Eleven rainbows: Melbourne in Winter 2017

This is a diary of my time in Melbourne, Victoria, Australia, containing musings, thoughts, notes written down in June and July 2017. Edited in August 2017 and February 2018. The number of rainbows is true and something else; everything else is as true as you need it to be. 


Day 1

A bird on a daring flight crashes from the sky, down, down, down, approaching us, this crowd waiting at these traffic lights by the library. Only right before hitting the ground right in front of us, in this very last fraction of a second, it comes to a halt, seems to pause in the air, before it rises back into the sky again. I’m in awe, I almost want to applaud the performance (even though I despise birds). I look around me to find out if anyone else has seen what I just saw there. Only one man and me noticed. His and my eyes meet and lock eye contact for a second. We both nod, knowingly, turn our heads and go our ways.

This is how it begins.

I’m overcaffeinated and underloved and most of my misery stems from distances and men. (This might as well become the title of my autobiography one day.) It’s been six and a half months since my last visit and I’ve been counting. Now, I’m back here to find out what has changed since, but much more interested in what hasn’t.

I’m so tired. Just so, so tired all the time. I stay in bed as long as I can, refusing to open the heavy brown curtains that block the overcast sky from my sight. I spend the mornings, the evenings and late nights working, because time zones are not my friend these days, and everyone I work with is so far away. In between, I face fundamental questions about the work I do, where I do it, and why. A friend talks me through a Visa processes for Australia and I’m tired.

Does Superman take superpower naps?

My dreams are mostly nightmares these days. Meanwhile, I learn that Berlin is having a few summery days, with temperatures around 35°C. Much later, I will learn that this time already came to a close after four days, and this was all of summer that Berlin got that year. And much, much later I will find out that this will be my year without a summer.

I’m so tired, and so cold. It’s cold, everywhere and always. When I’m outside, I hear the people here talk about winter like it meant something. Sometimes, when we’re out together, you’d spot dogs in the streets for me; the bouncy dogs look so happy when they’re walking. Walking by myself, I’m too tired to try. As I stroll past the library and cross paths with a seagull (we ignore each other; until today, it’s unclear whether it was polite or passive-aggressive ignorance), I watch a group of 50 blue suits collectively cross the street on the other side. All suits are the same shade of dark blue. It’s so close to #06224f. Right next to me, someone holds a phone to their ear, listening with eyes closed; they open their eyes and look straight ahead saying: “Take everything, nothing matters to me.”

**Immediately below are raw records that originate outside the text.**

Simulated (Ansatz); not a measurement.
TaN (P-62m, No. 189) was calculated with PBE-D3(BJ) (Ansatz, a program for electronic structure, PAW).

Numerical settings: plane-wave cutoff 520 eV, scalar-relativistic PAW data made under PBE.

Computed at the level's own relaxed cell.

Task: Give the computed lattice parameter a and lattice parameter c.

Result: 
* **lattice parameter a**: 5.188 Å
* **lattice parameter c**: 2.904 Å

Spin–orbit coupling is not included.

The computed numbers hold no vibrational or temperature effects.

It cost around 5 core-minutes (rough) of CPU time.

A child smiles at me. I think about what matters and still wait for the traffic lights. Jaywalking is practiced on a regular basis here, even during traffic as heavy as this one right now, so it is very surprising that so many people have gathered here and stayed for so long that it allows for a glimpse into their lives, or this version of their lives that’s right here, waiting as much as I am, or even more.

I find an “I heart NYC” sticker on a lamppost. I do heart NYC as well, and I’d love to go back. It’s funny how, no matter where we are, we dream of being somewhere else. Maybe it’s this casual unfulfilled thought of escapism, the inner sticker on a lamppost, that keeps us from running wild right where we are. It’s not always the light that makes a city special; sometimes it’s only the façades that create reflections.


Day 4

The weather is bad, but at least it’s authentic. These are days for velvety coffee and dreams of the sun. I admire the dip section in the supermarket and am very happy about the opportunity to finally try French Onion dip. As I tell someone about it (very proudly), they break into laughter and tell me that this has been absolutely out since the 90s, and I tell them that it’s still absolutely en vogue in my life.

In front of the museum, there’s a white van parked close to a wall, doors slid open. There’s only one woman inside of it. She sits in the middle of three rows of passenger seats, close to the door, her chin leaning on her arms that are resting on the headrest of the seat in front of her. She looks out into a distance that’s not there.

In the first exhibition, I see: a baby donkey; a dolphin; a woman dressed in a long red skirt, forming a bridge with her body; a baby’s and a grown-up’s feet; a collection of circles and paper balls; the question of all questions. As I walk out, they’re playing my favourite Elton John song.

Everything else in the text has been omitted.